The markup of the CLARITY Act in the Senate Banking Committee is set to start Thursday at 10:30 AM EST, and it is considerably more complex than the bill’s sponsors might have hoped. Thursday is the close for all amendment submissions. Crypto journalist Eleanor Terrett reports that there are already 100+ amendments filed, with it possible the number will again approach the 137 filed before January’s markup was delayed indefinitely right before it started. It’s not going to be a quick procedural walk-through today. It’s a high-stakes negotiation.
Warren’s 40+ amendments, and the one that matters most
For her part, Senator Elizabeth Warren offered over 40 amendments. She is the single biggest contributor. There’s variety, but one amendment weighs the most:
Warren has submitted a floor amendment that would prevent the Fed from opening master accounts for crypto companies. Master accounts are not an obscure technicality. They provide an institution with direct access to the U.S. payments system. In the absence of an account, a crypto company operating under the terms of the CLARITY Act would still not have access to essential banking services no matter what the bill allows. Regulatory clarity is only achieved on paper; there will be no access.

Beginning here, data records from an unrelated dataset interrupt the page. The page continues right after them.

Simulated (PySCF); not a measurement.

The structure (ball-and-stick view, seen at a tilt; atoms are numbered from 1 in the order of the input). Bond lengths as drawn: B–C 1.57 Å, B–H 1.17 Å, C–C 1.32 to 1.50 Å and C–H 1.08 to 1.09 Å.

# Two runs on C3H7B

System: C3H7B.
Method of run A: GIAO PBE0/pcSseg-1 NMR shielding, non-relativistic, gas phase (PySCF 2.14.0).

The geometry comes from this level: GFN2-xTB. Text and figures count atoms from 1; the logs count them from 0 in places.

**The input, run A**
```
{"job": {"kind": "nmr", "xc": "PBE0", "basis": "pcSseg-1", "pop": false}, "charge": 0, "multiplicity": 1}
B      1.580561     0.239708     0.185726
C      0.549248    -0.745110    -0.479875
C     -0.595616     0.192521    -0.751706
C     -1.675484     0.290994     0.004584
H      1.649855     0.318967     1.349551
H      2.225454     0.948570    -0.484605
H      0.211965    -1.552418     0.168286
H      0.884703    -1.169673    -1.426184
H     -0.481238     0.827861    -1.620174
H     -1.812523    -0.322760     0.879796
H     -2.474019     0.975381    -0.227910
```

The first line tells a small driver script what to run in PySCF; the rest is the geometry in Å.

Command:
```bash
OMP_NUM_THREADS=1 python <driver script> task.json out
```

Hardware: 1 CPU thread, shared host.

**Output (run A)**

Warren brought up ethical considerations as well, stating that the bill has no provisions to prevent federal officials from profiting from the bill. She highlighted the at least $1.4B in crypto-related profit that this administration and family have generated since entering the office. Senator Kristen Gillibrand had previously said at Consensus in Miami that an ethics provision was being drafted.
Reed and Smith file the amendment most likely to fracture the committee
The most well-positioned amendment that Senators Jack Reed of Rhode Island and Tina Smith of Minnesota submitted to the mountain of amendments was designed with maximum advantage in mind. The Reed-Smith amendment implements the industry’s proposed limits on stablecoin yield, specifically those in the form of interest-like incentives “substantially similar to interest on deposit.”
Punchbowl News reported the purpose of the filing is to “force each senator on the committee into a binary, up or down, vote: pro-crypto or pro-bank.” A vote where pro-bank Republicans will have to walk a bit.
There was a separate amendment that Reed filed that also barred the use of cryptocurrencies as legal tender and would not allow taxes to be paid in crypto. This is in direct opposition to Representative Warren Davidson’s bill that passed last year allowing the use of bitcoin for such purposes.
What Saylor sees, and where BTC stands
Strategy founder Michael Saylor characterized the CLARITY Act as integral to his overarching narrative on Bitcoin acquisition strategy. With the act designating BTC & ETH as non-securities based on their role as primary assets of a spot ETP, both asset classes could receive SEC immunity and unlock vast institutional investment funds. Furthermore, Saylor singled out the recognition of activity-based compensation in DLTs as crucial for “responsible digital yield markets.”
Bitcoin is currently trading at $79,701, down 0.99 percent on the 24-hour timeframe and 10.18 percent YTD, while it is up 17.73 percent on 90-day terms. Market cap is $1.60T with $31.59B on the 24h timeframe. No breakout is priced in; however, a clear committee increase removes a significant uncertainty.
The infrastructure question underneath the politics
The CLARITY Act could still get out of committee on a party-line vote, but it significantly hurt its chances at the 60-vote threshold for cloture in the Senate. Big labor organizations like SEIU, AFT, NEA and AFSCME have already called on the Senate to vote it down. In the case of the committee approves the bill on Thursday, final floor vote is expected for June or July.
The deeper consequence of continued stalls is not the immediate price impact. Renna Ba, Head of Ecosystem at Morph, told The Coin Headlines about just what’s riding on this vote.
“The failure of the CLARITY Act is not just a setback for the crypto industry. It has a ripple effect on global commerce and the people who need better payment infrastructure most will feel it first. Stablecoins have already proven their utility as programmable, dollar-backed instruments for real payments payroll, remittances, merchant checkout, cross-border treasury.”
Renna went on to say that, “Reality does not reverse without legislation. What does stall is the bridge between what we have built and the traditional financial institutions, payment operators, and enterprise businesses that are ready to integrate but need a clear regulatory framework before they can commit. Without the CLARITY Act, banks, card networks, and payment processors face unresolved questions about how stablecoin instruments are classified, which regulator they answer to, and what compliance obligations apply. Those questions don’t make stablecoins less useful. They make the legal path to adopting them harder to navigate and for institutions managing fiduciary responsibility, harder to navigate often means not yet.”